(picture courtesy : Google images)
Today is just another day I am watching a movie. The same movie. Again.
The thing about a Christopher Nolan movie is that everytime you watch it, it has something new to offer. It makes you ask questions you usually don’t, and enables you to find joy you usually didn’t notice was around.
Nolan’s movies are more than what meets the eye, or the intellect.
Interstellar was not just about time travel. A Father-Daughter relation which transcends both time and space (“I love you forever, and I am coming back”), dust and blight which does not cow down the human spirit, survival instinct...you name it.
The world has been telling us about the power of dreams. Inception puts dreams on the dissecting table and awes us with the nitty-gritty’s. Therein again lies a man’s longing desire to unite with his children, a loving wife who was long gone from his life but not from his dreams, the value of team work and improvisation, a dying father’s love for his over-ambitious son (“I am disappointed that you even tried”).
About the Batman trilogy – well, it saved a superhero from going into oblivion, thanks to the disaster of the previous franchises.

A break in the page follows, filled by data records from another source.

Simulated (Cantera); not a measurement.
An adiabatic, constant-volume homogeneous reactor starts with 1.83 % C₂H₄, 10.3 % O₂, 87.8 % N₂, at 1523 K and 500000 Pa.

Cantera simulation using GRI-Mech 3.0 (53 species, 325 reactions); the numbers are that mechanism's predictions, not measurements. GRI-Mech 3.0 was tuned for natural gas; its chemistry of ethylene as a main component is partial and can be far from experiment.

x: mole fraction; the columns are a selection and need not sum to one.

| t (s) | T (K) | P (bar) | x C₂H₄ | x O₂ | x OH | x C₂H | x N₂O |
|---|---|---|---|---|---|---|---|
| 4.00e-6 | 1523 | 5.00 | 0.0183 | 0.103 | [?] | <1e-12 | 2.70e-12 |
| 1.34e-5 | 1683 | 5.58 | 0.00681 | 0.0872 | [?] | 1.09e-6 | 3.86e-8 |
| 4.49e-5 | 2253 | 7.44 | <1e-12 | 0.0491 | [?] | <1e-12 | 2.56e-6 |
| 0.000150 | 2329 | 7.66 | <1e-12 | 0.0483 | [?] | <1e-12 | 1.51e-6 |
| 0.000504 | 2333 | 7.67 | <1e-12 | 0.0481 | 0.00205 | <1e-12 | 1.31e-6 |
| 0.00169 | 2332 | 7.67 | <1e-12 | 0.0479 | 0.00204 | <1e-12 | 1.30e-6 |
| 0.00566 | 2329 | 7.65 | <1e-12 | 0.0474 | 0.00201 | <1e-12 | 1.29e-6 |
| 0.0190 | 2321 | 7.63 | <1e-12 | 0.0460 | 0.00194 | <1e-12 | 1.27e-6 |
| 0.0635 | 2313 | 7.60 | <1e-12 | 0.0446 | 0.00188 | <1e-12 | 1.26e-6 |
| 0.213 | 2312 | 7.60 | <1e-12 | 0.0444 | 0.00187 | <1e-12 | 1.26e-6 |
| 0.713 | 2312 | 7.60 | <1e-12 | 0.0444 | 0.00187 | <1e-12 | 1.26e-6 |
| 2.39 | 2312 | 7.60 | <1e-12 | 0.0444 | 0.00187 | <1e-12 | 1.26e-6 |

Memento was worth an experiment of all sorts - a story that goes from the end to the beginning (enough with flashbacks!), a thriller with a stoic protagonist like Guy Pearce.
About Dunkirk,...well, I haven’t watched it yet. Why? Because it’s backup!
A Nolan fills you with a sense of calm and satisfaction once it ends, even though it leaves with a sense of suspense (remember the spinning totem at the end of Inception, did Cooper finally meet Amelia and so on). Added to that is Hans Zimmer’s magical music – makes us realize how story telling is incomplete without the perfect background score. Remember how in Interstellar, when the team lands at Miller’s planet and every hour counted 7 years back on earth, the background music is just “tick-tock, tick-tock”...how simple, yet so befitting!
There was once an interesting question in an interview with Aamir Khan doing rounds in the Indian media – “Can we ever make a movie like Inception?” I don’t precisely remember what Mr. Khan answered, but, I do have a counter-question – Can anyone? Or, for that matter, do we really need to? When was the last time someone had asked – “Can we ever paint a piece like the Mona Lisa or a create something like Beethoven’s Fifth Symphony ?"
In an age, when movies are about cheap thrills, the unconventional in a conventional world, blood, gory and cuss words, Nolan is a breed apart. If movies are about expressions of creativity, Nolan has a craft which connects directly with the viewer and makes her think and feel like no other movie maker does.
Great artists, philosophers and scientists did that, and Nolan is doing that too- making us think out of the box.